Regression Analysis – Gauss-Markov Assumption Violations in Simple OLS

gauss-markov-theoremregression

I am creating a simple linear model with the following form:
$$ y_i/x_i = \alpha + \beta x_i + u_i $$

The response variable has different name other than $y/x$, but it is essentially normalized by X as shown above.
So if the response, by definition includes part of the predictor can I regress this response on X, without introducing problems of bias or inefficiency? If no, can I have help with the intuition?

Best Answer

Your model is equivalent to: $$y_i=\alpha x_i+ \beta x_i^2+u_i x_i .$$

Note $\varepsilon_i = u_i x_i$, such that this model rewrites: $$y_i = \alpha x_i + \beta x_i^2 + \varepsilon_i .$$

So the two differences with a usual linear regression model are:

  • you don't have a constant term,
  • the errors $\varepsilon_i$ are proportional to the covariates $x_i$.

I don't think that the absence of constant term is a big deal (maybe I'm wrong...), but the other point is.

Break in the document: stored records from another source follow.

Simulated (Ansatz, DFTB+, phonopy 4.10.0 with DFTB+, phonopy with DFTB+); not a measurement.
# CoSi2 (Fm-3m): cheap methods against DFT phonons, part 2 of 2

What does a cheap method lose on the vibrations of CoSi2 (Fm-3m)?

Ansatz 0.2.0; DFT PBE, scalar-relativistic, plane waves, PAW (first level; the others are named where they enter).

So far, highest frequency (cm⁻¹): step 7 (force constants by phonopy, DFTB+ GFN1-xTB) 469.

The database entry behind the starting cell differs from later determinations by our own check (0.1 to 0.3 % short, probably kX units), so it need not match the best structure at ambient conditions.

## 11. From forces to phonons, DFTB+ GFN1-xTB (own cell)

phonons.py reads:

To have Gauss-Markov theorem, you want the $\varepsilon_i$ to have:

  • null expectation,
  • constant variance,
  • null covariance.

In order to have that, you need assumptions on you $x_i$ (which you don't need to have Gauss-Markov theorem for a classical linear regression). Such assumption could be that the $x_i$ are independent from the $u_i$ and have constant mean and variance. Then you'll have that the $\varepsilon_i$ satisfying the three conditions.

So, as Nick Cox commented, the answer is: it depends. If you have a fixed design ($x_i$ are constant), then no (the $\varepsilon_i$ won't have constant variance). If you suspect the $u_i$ not to be independent from $x_i$, then no again. But if the $x_i$ are i.i.d. and independent from the $u_i$, then I think yes.